In many ways, Sheppard seemed fated to his career as a newspaperman dedicated to protecting the outdoors. Growing up in Romulus, Michigan, Sheppard remembers his dad, an engineer, taking him on fly-fishing trips Up North. “I can still show you where I caught my first fish on a fly on the South Branch of the Au Sable,” he says. “It was a streamer. I was 5 years old.”

His father loved fishing so much that he stopped to fish the Au Sable before heading home to Romulus on his way back from duty in World War II. Sheppard also credits his father with encouraging him in the newspaper business. After he told his dad he was going to be a newspaperman someday, his dad would pull articles out of the daily newspaper and then command the boy, “All right, rewrite this.” Sheppard smiles at the memory. “I don’t know how he knew it was better [when I got done].”

The Korean War interrupted Sheppard’s career path. “In June 1950, I went into the Army for three years,” he says. And at that point he stops and speaks no more of it. Sheppard, who regularly machine-guns questions at interviewees, can barely suffer being interviewed about anything, but especially his war years. He rebuffs questions with “I don’t know,” “I can’t remember” and, more candidly “I’m not going to talk about it.”
But his friends tell stories. “He has 11 Purple Hearts. He got into the war when he was 16. He lied about his age,” says Rusty Gates, president and founder of Anglers of Au Sable and a longtime pal of Sheppard’s. “The Au Sable River means a ton to him. When he was in Korea as a POW, it was the images of that stream that got him through it.”

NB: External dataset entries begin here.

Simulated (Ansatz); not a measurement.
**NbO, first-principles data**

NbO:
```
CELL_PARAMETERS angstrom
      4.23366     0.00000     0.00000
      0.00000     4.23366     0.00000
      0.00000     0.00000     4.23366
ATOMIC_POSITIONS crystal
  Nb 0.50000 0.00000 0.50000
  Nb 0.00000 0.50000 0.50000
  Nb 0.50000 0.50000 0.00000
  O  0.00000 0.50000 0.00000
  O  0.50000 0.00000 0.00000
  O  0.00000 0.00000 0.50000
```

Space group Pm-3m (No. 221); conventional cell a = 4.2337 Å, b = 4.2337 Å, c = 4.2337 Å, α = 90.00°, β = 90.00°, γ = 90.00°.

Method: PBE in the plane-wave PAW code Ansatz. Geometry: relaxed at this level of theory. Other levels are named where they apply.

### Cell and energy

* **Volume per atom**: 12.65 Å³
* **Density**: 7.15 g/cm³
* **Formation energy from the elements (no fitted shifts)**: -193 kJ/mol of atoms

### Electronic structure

Howard Tanner, a former Michigan DNR director and friend of Sheppard’s tells his own tale. Not long ago, Tanner recounts, Sheppard went with Mary Lou to buy some lemons. When they got to the store a man was sitting out front. When he saw Sheppard he said: “You’re Lieutenant Sheppard.”
Sheppard answered, “Not for a long time.”

“I want to thank you,” the man said. “One time I was lying wounded in front of the wire, and you came out and dragged me back to the trench. I still have the scars.”

Sheppard returned from the war to work at various newspaper jobs. He started at the Ypsilanti newspaper working for $26 a week. Then he moved on to Associated Newspapers, covering Detroit’s western suburbs.

Later in the 1950’s, he went back into the Army for three more years and was stationed in Alaska at the Army Cold Weather and Mountain School at Fort Greeley. “I climbed Mount McKinley two and three-quarters times. The three-fourths was a rescue,” he says.